11 December, AtoZForex.com, London – CitiFX argues all about Fed hike and an immediate USD impact after the expected Fed's interest rate hike next week and how it will play out in 2016. Meanwhile, BNP Paribas points that a hike is a hike and sees current FX levels as an opportunity to add to long USD positions.
Citi – All about Fed hike
Citi argues that the Fed has no incentive to sound upbeat at the next week’s FOMC meeting. The central banks’ priority will be to explain that the US economy is robust enough to handle the beginning of normalization cycle.
“We doubt that they want a strong USD to follow immediately on lift-off as it would probably be associated with weaker equities and pressure on asset market during a period of low liquidity,” Citi added.
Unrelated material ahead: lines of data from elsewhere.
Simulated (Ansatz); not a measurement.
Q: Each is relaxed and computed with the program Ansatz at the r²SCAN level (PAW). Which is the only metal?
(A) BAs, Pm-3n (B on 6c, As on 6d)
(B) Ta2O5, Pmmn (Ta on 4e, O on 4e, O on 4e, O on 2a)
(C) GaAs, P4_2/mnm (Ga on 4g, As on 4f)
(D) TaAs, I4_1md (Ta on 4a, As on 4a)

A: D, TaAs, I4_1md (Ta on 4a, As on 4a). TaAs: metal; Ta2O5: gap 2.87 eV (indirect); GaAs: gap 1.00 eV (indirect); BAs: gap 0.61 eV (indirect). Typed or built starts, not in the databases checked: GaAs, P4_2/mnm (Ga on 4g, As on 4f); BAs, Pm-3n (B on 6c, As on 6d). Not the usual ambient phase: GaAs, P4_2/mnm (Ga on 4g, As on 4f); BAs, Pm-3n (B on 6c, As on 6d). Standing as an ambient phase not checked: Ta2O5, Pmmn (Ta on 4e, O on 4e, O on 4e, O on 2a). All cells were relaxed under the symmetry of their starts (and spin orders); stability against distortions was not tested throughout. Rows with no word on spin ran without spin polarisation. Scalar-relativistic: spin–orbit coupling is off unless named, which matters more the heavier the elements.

Once the fundamental normalization has been established, the Fed could revert to a data dependent hiking path, which might imply a faster pace of hiking thereafter, Citi adds. However, we could argue that the US data, especially after the initiation of the tightening, would only weaken the data relative to the one accommodated by an easier policy. Thus in turn making the hiking path slower.
Consider reading: Goldman Sachs USD bulls
“This (data dependency) may not come through immediately in 2016 strengthen as the rate path firm, but as H1 progresses we expect to see the USD strengthen as the rate path firms," Citi argues.
BNP Paribas – A hike is a hike
BNP Paribas expects the Fed to increase rates by 25bp on Wednesday and sees current FX levels as an opportunity to add to long USD positions.
"Our rate strategists expect a rise of around 50bp in US 2y yields by early 2016 to provide substantial support to the USD,” BNP Paribas projects.
Moreover, BNP Paribas FX Positioning Analysis suggests relatively neutral long USD positioning, leaving room for the position built up ahead of the FOMC meeting. Also recent USD weakness lowers the risk of the committee sounding overly concerned about elevated FX levels.